A spokesperson for UN High Commissioner for Human Rights Navi Pillay [official profile] said Friday that Pillay has sent a letter to Egyptian President Mohamed Morsi [BBC profile] urging him to reconsider [press release] a recent decree expanding presidential powers. Pillay worries that the Constitutional Declaration, while a welcome effort towards reaching out to the judiciary and political parties, has the potential to allow violations of the International Covenant on Civil and Political Rights [text] and the International Covenant on Economic, Social, and Cultural Rights [text], which Egypt ratified in 1981. Pillay stated:
The three slogans of the Egyptian Revolution, were liberty, freedom and social justice. These same principles underlie all international human rights law, including both Covenants. In order for them to be achieved, there need to be prompt, effective and impartial investigations, truth-seeking processes, judicial accountability mechanisms, and reparation programmes, as well as a strengthening of institutional reform and guaranteeing of non-recurrence of the violations that were rampant during the Mubarak era.There are additional concerns that the Constitutional Assembly did not adequately represent a full political and cultural spectrum, and that actions such as adopting a Constitution might cause further tension.

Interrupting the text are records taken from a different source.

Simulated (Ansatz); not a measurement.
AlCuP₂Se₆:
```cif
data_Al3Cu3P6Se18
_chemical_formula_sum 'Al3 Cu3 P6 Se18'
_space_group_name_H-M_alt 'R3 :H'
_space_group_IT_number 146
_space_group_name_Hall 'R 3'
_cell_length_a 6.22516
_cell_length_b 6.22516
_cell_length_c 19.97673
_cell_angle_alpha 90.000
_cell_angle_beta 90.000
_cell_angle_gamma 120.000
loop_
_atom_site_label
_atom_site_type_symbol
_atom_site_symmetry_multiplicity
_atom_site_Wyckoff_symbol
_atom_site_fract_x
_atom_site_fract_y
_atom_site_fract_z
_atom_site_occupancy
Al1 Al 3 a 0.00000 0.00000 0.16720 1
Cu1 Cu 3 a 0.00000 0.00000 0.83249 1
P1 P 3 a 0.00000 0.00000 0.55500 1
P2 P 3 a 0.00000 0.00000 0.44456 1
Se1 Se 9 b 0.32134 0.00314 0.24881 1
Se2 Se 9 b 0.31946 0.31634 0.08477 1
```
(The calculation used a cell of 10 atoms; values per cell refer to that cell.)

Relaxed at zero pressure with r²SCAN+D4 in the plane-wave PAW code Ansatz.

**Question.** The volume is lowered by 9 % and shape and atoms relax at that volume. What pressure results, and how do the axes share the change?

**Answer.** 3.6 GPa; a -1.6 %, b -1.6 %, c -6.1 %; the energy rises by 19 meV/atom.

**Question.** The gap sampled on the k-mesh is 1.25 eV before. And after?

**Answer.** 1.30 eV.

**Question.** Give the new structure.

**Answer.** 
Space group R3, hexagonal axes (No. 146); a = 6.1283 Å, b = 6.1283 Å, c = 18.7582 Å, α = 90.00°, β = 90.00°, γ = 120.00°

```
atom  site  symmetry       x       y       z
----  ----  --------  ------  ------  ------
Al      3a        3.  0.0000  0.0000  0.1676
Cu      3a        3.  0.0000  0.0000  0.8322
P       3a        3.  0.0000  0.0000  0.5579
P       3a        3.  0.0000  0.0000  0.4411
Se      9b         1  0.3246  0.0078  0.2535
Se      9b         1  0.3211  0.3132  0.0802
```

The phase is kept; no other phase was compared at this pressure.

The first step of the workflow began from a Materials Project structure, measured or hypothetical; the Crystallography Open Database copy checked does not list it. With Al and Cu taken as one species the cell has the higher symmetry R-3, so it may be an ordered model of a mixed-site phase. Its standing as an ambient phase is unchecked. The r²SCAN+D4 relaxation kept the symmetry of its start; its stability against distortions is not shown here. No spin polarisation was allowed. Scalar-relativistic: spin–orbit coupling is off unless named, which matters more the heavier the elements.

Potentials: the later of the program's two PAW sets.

Egypt has undergone some political turmoil since its revolution [JURIST feature]. Earlier this week Egyptian courts suspended work to protest the decree [JURIST reports] issued by Morsi last week which removed judicial review of his actions and vastly expanded his power. Morsi agreed to meet with the judges [JURIST report] earlier this week to discuss the decree. In October Human Rights Watch [advocacy website] urged Egypt to amend its proposed constitution [JURIST report] to comply with international treaties. In August a lawyer in Egypt filed an appeal challenging a declaration by Morsi granting himself complete legislative and executive power [JURIST reports]. In July, a few days after he was sworn in, Morsi issued a decree [JURIST reports] calling the Egyptian parliament back into session, despite a previous ruling by the country's Supreme Constitutional Court [official website] dissolving parliament after finding that one-third of its members were elected illegally. The court suspended Morsi's decree two days later, after which Morsi vowed that he would respect the ruling [JURIST reports]. Days before its dissolution, the Egyptian parliament elected a new constitutional council after lawmakers finally reached an agreement [JURIST reports] on the political composition of the council. In April the country's Administrative Court temporarily suspended [JURIST report] the work of the Egyptian Constituent Assembly after ruling in favor of a lawsuit challenging the constitutionality of the formation of the panel.